Several of us at IG are reflecting on a great week of learning and connecting at the American Evaluation Association’s annual conference in Washington, DC earlier this month. We attend every year to learn, and to share our lessons learned, with fellow evaluators. We had so much fun meeting and learning from fellow lifelong students of evaluation! We also noticed several themes emerge:
Evaluation = learning
With a conference theme of “From Learning to Action,” it’s no surprise that a lot of learning went on in DC when evaluators invaded. What stuck out to us was how learning can make evaluation more accessible. Focusing on evaluation to learn—about a program, target population, issue—not to evaluate, can make evaluation more approachable (thanks to DC-based Innovation Network for that framing). Evaluation capacity building, something we love at IG, can demystify evaluation while also equipping community members with the tools they need to increase impact.
That leads to another benefit of focusing on learning and capacity building—it makes evaluation less scary! In a session on capacity building, a speaker from Evaluation for Change spoke about creating a “culture of learning” to replace a “culture of fear.” This is important to us here at IG—in one of our presentations, we talked about creative ways we have used capacity building to increase the utilization and equity of evaluation.
We also learned the value of shared understanding around words we use across different fields. As social impact measurement becomes more and more a part of our work, this becomes more important. Social Value U.S. presented on the new “Impact Management Glossary.” Check it out to learn what different words can mean in different fields of practice. Fun fact: in some Spanish interpretations, “evaluation” first translated to “inquisition”—language matters!

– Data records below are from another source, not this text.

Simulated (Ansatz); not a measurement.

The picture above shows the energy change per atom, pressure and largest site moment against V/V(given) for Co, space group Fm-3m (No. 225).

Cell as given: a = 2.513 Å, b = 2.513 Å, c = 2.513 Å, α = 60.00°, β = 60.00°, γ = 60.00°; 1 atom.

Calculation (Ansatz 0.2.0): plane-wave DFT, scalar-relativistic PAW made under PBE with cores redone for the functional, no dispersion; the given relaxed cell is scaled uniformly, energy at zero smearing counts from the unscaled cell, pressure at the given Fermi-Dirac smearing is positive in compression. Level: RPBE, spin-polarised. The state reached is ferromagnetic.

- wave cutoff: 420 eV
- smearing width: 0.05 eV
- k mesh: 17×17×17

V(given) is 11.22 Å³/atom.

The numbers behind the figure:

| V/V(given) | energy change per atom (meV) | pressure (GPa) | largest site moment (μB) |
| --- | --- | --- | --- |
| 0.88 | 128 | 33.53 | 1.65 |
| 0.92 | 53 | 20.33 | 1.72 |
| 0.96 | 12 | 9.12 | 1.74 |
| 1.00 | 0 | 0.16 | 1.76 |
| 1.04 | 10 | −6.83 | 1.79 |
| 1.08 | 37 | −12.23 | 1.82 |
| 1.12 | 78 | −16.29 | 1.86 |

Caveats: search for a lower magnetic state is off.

Good evaluation takes time
Evaluators left AEA empowered to take the space and time needed for valid, culturally-responsive evaluation. A comment that stuck with us from Public Policy Associates’ session on a racial equity lens was that it is an evaluator’s role—and responsibility—to tell a client how long it will take to do an evaluation the right way. This time allows the evaluator to apply expertise to conduct data collection with traditionally marginalized groups, apply a racial equity lens, and connect with key informants in the community of focus. Sometimes this calls for deep conversations with clients, and as external evaluators, we bring the third-party perspective that can help move those conversations forward!
Evaluators have a social responsibility
On the topic of cultural responsiveness, many at AEA agreed that evaluators have a social responsibility. Former AEA President Kathy Newcomer urged the more than 4,000 evaluators in attendance (and 1,000 more tuning in online!) to hold themselves accountable to the people served by what they evaluate.
Melvin Hall of Northern Arizona University, who moderated the AEA dialogues on race and class, said this can mean exposing what is hidden to clients, and bringing race equity into consideration, even in the face of pushback.
We continue to reflect on what we learned at AEA, and how it applies to our practice. But we’re already looking forward to next year!